A bleak week and a curious week. Ordinarily we're a secular society, but suddenly people who never usually utter religious words were praying for the miners and their families.

Prime Minister John Key led the way on Monday, with the headline: "I pray to God they are alive."

And then followed similar sentiments from surprising closet Christians: Mark Sainsbury on Close Up, when interviewing a mother of one of the miners. Perhaps Sainsbury (when his producer is particularly bossy) is familiar with what's known as the soldier's prayer: God help me this time and I promise I'll never trouble you again.

When the Chilean miners were entombed for weeks but in communication with their rescuers, we watched as they and their families prayed daily for strength, comfort and a safe reunion.

Back then, Wall Street Journal columnist Daniel Henninger opined it was not the power of prayer which saved the Chileans, but a "smashing victory for free-market capitalism".

This prompted applause from atheists close to home, such as on the New Zealand Business Roundtable blog, which pointed out that free trade and an open economy had more to do with the happy ending in South America than anything done by God.

Capitalists state that industrial accidents do not occur because of an act of God, so why do Christians think praying to God will somehow effect a miracle of intervention? It is to capitalism, and capitalism alone, that man should look for help, they say.

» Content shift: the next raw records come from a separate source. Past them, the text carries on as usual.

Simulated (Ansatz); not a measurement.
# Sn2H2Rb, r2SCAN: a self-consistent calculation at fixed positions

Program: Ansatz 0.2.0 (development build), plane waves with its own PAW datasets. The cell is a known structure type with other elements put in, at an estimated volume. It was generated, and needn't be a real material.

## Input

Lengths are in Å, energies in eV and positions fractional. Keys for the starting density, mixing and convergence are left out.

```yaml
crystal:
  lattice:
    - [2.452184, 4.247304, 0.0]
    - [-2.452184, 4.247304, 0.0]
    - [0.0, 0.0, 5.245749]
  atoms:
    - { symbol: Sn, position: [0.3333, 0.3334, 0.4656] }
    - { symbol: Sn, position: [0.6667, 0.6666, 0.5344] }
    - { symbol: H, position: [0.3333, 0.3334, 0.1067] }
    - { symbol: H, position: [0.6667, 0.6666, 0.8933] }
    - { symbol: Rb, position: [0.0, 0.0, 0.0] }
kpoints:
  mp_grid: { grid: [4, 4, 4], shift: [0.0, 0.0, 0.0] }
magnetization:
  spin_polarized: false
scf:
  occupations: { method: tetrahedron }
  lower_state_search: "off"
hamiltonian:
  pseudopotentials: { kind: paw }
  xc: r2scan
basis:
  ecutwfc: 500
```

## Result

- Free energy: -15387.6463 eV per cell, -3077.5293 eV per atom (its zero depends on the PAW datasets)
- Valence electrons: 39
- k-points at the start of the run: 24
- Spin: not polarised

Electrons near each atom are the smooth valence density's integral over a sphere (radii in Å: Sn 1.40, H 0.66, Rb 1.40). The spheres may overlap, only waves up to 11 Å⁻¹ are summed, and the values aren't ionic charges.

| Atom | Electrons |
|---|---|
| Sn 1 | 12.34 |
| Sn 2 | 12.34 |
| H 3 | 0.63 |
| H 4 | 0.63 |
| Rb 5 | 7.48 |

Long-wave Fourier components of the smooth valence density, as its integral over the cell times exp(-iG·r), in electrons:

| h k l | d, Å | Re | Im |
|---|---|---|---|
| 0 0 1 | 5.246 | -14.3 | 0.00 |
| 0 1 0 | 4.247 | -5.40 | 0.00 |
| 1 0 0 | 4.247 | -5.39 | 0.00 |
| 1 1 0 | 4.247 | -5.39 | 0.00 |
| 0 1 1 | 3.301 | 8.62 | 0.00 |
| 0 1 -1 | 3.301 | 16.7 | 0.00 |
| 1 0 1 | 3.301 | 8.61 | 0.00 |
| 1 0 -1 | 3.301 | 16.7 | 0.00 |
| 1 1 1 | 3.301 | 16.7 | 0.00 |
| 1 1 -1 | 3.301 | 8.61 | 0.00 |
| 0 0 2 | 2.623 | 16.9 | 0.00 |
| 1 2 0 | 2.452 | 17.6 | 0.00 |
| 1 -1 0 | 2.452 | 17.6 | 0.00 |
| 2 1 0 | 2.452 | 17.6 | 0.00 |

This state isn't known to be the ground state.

This week on Facebook, Key's prayers prompted the same harsh mocking from avowed atheists: "Here we go again - prayers making their way to God for a miracle to save the poor miners. When will theists accept that disasters are often man-caused, and their rescues entirely man-made?"

In other words, prayers won't save you, you miners, focus on the realities of the rescue mission. But of course, trapped miners would have been aware their rescuers would drag out all the latest technology, developed thanks to capitalism and the profit motive, to save them.

We can assume, though, they would also have been comforted by knowing their families and communities were praying for them. And if they were hurt badly or dying, they might also pray for strength, for their energy/life force, or souls, to stay close to those they love and leave behind.

Why does it have to be one or the other? Why do New Zealanders always have to be so polarised?

Reasonable religionists, spiritualists - or whatever you call them - don't totally reject capitalism. They embrace it every day. So why do fundamentalist capitalists so vehemently reject spiritualism - or mysticism, as some of them prefer to call it?

Well, I know why. Some of them call mysticism self-sacrifice, or altruism, as defined by philosopher Ayn Rand. But in her book, Philosophy: Who Needs It, she conjures her own definition of altruism then proceeds with a poor argument against it.

Kindness, respect for others' rights, goodwill - that is altruism as we know it, and probably what New Zealanders pray for.

When atheists dismiss religion, they overlook professionals who work in the area. My experience is with Anglicans, and I know how well trained they are, not just to read by rote from prayer books but to listen skilfully to those in need, hurting.

Ordinary folk can't do this. They edge away from the needy, the bereaved.

As a teenager I ran wild, off the rails as they say, for reasons I won't bore you with. My parents tried everything, and in despair sent the local vicar, Hone Kaa, to "have a word".

I was staunch, but Hone was able to penetrate my defiance because he was wise enough not to fight me.

It was 40 years ago. On my bedroom wall was the Gestalt prayer which Hone quite liked. I still do, too: "I do my thing and you do your thing. I am not in this world to live up to your expectations, and you are not in this world to live up to mine.

"You are you, and I am I, and if by chance we find each other, it's beautiful."